Awkward CUDA function call patterns under Nsight timeline

Hi All,

The question is a combination of 1080Ti, CUDA 11.1, Tensorflow 1.15, and Nsight Visual Studio Edition 2020.3.

I was studying the problem of inference speed difference between CUDA 10.2 and CUDA 11.1 (preliminary tests showed CUDA 11.1 slowed down by almost 50%), by observing the timelines of a simple Tensorflow model inference using Nsight Visual Studio Edition. Yet there are some awkward behaviors found in common.

Here are some of the observations I found common in both CUDA 10.2 and 11.1:

  1. Row “Compute” seems to be the timeline spent at GPU device level. Somehow there are idle periods in which no thread and device in the profile is busy. For example, in the screenshot attached, there is an idle time of about 0.84 ms between functions “EigenMetaKernel” and “ShuffleInTensor3Simple”.
  2. There seems to be delays between functions executing at “Compute” level and the levels above. cudaLaunchKernel calls at “Runtime API” level appear at “Compute” level with long time lags, and “Driver API” memory copy calls are executed before “Compute” level operations are complete.
  3. “Runtime API” level timeline also has a lot of idle periods in which no thread and device in the whole profile is busy.

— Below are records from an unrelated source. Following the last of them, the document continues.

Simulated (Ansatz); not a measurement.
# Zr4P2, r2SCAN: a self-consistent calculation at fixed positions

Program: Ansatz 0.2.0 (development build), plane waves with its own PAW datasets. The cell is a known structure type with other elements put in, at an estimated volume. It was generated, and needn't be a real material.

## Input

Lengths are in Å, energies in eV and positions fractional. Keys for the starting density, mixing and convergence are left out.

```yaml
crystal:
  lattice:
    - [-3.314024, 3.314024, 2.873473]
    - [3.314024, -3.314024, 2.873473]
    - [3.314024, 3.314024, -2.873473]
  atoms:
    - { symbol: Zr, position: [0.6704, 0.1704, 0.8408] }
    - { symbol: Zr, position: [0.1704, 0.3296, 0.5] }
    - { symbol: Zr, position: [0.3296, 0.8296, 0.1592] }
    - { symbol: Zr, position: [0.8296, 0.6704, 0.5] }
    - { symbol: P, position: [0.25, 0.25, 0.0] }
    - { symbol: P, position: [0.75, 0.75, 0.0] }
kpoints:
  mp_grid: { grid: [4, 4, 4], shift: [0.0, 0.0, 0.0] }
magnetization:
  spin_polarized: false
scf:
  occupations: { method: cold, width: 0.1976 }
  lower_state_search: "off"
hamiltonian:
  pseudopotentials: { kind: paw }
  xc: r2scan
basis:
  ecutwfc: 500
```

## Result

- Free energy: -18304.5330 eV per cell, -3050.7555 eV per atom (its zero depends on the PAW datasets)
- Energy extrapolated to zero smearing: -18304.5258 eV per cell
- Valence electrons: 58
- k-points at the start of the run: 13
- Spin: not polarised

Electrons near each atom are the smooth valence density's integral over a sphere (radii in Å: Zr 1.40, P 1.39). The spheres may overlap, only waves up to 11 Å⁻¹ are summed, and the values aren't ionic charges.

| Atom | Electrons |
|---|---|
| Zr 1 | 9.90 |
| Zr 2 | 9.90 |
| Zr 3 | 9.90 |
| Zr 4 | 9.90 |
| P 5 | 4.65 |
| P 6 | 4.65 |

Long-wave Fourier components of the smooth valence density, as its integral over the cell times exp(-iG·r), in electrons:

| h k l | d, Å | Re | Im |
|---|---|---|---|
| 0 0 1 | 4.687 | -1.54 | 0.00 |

I cannot explain the observations found, even with Tensorflow’s RunMetadata logging to cross-check the timelines. Am I misinterpreting the profile? Could anyone help explain some of the behaviors?

A reproducable application-level slowdown of existing code by 20% or more due solely to a change in CUDA version is an excellent reason to file a bug with NVIDIA. The reproducer code should be as simple as possible to minimize iterating with NVIDIA’s “intake team” iterating with the filer on repro.